Botany fees up to keep plans on track
SYDNEY Ports Corporation will raise its fees in line with consumer price index (CPI) increases as it battles to ensure it has enough funds for the $1bn Port Botany expansion.
New South Wales ports minister Joe Tripodi said last week that the amount charged in fees – essential to raise enough money to continue to fund the five-berth expansion – had fallen below expectation.
The global economic slowdown has caused a marked fall in cargo volumes moving through the port and that has meant the port corporation is earning less in shipping and wharfage revenue.
The project was predicated on continued growth in container throughput that was to have seen the new terminal come online about the time the existing facilities reached capacity.
With less trade moving through Port Botany, Sydney Ports had been left well behind its forecasted income.
Mr Tripodi said the State Government had “authorised the suspension of dividends to be paid to the government over the next few years to allow retained earnings to be used in funding the company’s capex program”.
The State Government would absorb the shortfall, but Sydney Ports will continue in its plan to increase charges from July 1.
Wharf fees will continue to be charged in line with the original plan outlined at the start of the project, limited only to biennial increases based on CPI.
Sydney Ports chief Grant Gilfillan said navigation service charges had not been increased since 1996 while container wharfage charges had been unchanged since 2007.

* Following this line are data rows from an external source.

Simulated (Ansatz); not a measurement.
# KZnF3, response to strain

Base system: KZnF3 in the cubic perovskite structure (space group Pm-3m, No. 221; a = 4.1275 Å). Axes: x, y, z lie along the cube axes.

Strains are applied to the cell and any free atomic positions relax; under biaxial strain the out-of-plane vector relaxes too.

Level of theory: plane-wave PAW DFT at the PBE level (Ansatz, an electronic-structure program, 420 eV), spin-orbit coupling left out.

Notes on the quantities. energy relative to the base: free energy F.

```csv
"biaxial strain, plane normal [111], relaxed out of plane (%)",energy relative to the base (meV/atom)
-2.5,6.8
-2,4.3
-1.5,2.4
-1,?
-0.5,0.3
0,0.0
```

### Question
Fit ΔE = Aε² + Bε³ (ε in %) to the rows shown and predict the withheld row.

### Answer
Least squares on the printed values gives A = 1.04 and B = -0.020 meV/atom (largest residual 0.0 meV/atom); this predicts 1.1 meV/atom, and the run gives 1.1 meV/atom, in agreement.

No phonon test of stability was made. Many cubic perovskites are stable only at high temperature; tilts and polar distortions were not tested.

Maritime security charges for full international import and export containers will rise from $1.50 to $1.60 per teu.
“Sydney Ports Corporation has a history of price restraint and responsibility,” Mr Gilfillan said.
“Even with the latest modest increases to container wharfage and navigation service charges, Sydney Ports Corporation’s total charges are lower than what they were 15 years ago.”
Work is well advanced on the 60 ha reclamation at Port Botany, which will provide five new berths stretching 1,850 metres and to a 16.5 metre draught.